Where next for the constitutional conversation about a united Ireland?

There is nothing novel about the ‘new’ in new Ireland. But what do people mean when they insert it?

There is little doubt that this island has entered a new phase in the constitutional conversation about a united Ireland. The constant plea in recent years has been for proper preparation. That has commenced. More and more substantive contributions are emerging. Civil society, political parties, politicians and academics, among others, are making rigorous and serious interventions. Books, articles, blogs, podcasts and opinion pieces regularly appear. The efforts of the Oireachtas are, for example, notable, with the Seanad Public Consultation Committee and the Committee on the Implementation of the Good Friday [Belfast] Agreement advancing work on the constitutional future.

While the Irish Government’s Shared Island Unit could be much more ambitious, it is producing useful outputs. If permitted to embrace all aspects of the shared island agenda, and supported accordingly, its potential is enormous. It is significant that Sinn Féin and the SDLP have each established commissions. Ireland’s Future, the Shared Ireland Podcast Team and the Constitutional Conversations Group are just some examples of those shaping a determined and focused civic response. Many know that the constitutional question will be asked and are doing their best to complete the necessary homework. None of that will be wasted whenever the time comes. Where might this go now and what are the challenges?

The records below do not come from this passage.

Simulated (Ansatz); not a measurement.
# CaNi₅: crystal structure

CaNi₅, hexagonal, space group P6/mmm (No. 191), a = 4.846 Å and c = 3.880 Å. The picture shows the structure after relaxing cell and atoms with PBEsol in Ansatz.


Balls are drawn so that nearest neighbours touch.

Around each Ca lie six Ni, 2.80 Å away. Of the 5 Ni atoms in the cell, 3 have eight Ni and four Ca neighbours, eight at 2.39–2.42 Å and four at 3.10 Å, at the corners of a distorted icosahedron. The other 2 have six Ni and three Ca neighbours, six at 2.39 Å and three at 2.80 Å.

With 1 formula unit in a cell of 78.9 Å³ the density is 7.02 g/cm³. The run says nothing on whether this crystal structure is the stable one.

First, it is essential that specific and ambitious projects on the new and united Ireland option are designed, undertaken and completed. Comparative initiatives that promote descriptive accounts of what is there now have genuine intrinsic value, but there needs to be an additional step. What constitutional model will be proposed? What will the detailed structures of a reunified Ireland be in relevant areas? What referendum promises will be included and how will they be practically achieved? What will the evidential underpinning be for commitments made? How much will be known in advance and what mechanisms might follow the referendum? Possible answers to these questions are there, and well-known, but must be articulated in greater detail. Eventually choices will have to be made, ones that are likely to prove persuasive.

Brexit mess

For those still expressing reservations, remember this is about how the island might be shared in the future and should therefore upset no one who respects the foundational values of the Belfast Agreement. It makes no sense to avoid facing into concrete options for an already anticipated future scenario for this island. One that looks increasingly possible as a consequence of the Brexit mess.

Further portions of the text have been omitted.